You could make a map like that one of two ways.

 

The hard way was the one Nintendo went with for many of its pixel-perfect maps in early issues of Nintendo Power, where the console was hooked up to a frame capture device that sent graphical information to a computer programmed to take a new screenshot every time the scene shifted a certain number of pixels in a given direction. Then it was the artist's job to stitch those images together in Photoshop or another editing program. This often resulted in player and enemy sprites being visible and 'lines' where the stitch work wasn't 100% accurate (look at the maps for, say, Double Dragon in the very first issue of Nintendo Power, or the maps for Goonies II in Nintendo Fun Club and you'll see this used). Unofficial strategy guides had to rely on this method for their pixel-perfect maps, because they weren't working with the developers. The only alternative was to have someone hand-draw the maps, which was cheaper but far less useful and informative. :)

 

The easier way was for companies who had access to the level data on the development computers to supply the image information to the magazine or guide maker, who could then put it together and lay it out in whatever way they needed. From what I understand, some companies were more friendly about handing this information out to publications than others. :)

 

*huggles*
Areala

Do you happen to know any additional information about the frame capture devices? They sound like a really interesting piece of hardware!

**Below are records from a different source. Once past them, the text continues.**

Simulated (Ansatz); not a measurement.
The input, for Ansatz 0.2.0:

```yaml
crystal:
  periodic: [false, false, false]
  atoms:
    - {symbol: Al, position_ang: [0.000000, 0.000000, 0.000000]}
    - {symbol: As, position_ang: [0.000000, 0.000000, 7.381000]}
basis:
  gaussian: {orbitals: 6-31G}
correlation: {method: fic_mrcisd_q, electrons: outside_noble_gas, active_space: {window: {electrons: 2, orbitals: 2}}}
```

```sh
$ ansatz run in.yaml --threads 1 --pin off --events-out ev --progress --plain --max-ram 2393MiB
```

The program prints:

I downloaded Nintendo Power issue 1 and see exactly what you mean when I look really closely I can see the stitch lines you mentioned on Double Dragon and even Mario:

d2589e1cb3.png

I'm guessing the later issue started to use the hardware or developer contacts to get the images as they seem a bit cleaner :)

I've listened to podcasts like the Player One Podcast with former EGM editors where they had a screenshot capture device hooked up to a PC where you would have to press a key to capture a screenshot. Which sometimes would be a pain in the ass in the middle of play. Arealea's answer is pretty thorough. But you can see that sometimes when scanning these old issues, at the zoomed in level you can see the seems where they stitched stuff together. Some games have debug modes where you can scroll the whole level. Older magazines actually hand drew art to look like screenshots. Talking Atari 2600 era. And ya photoshopping them together. Not hard to remove a character out. Especially with the nature of game art with repeating texture data and tiles.

I'll look for that Player One Podcast with the former EGM editors thanks for letting me know.

I didn't realise some games had a debug mode where you could scroll the whole level, do you happen to know which games they were?

That's a very good point about the repeating texture/tile data it would be easier than I initially thought because they can find out where the tiles line up and edit accordingly.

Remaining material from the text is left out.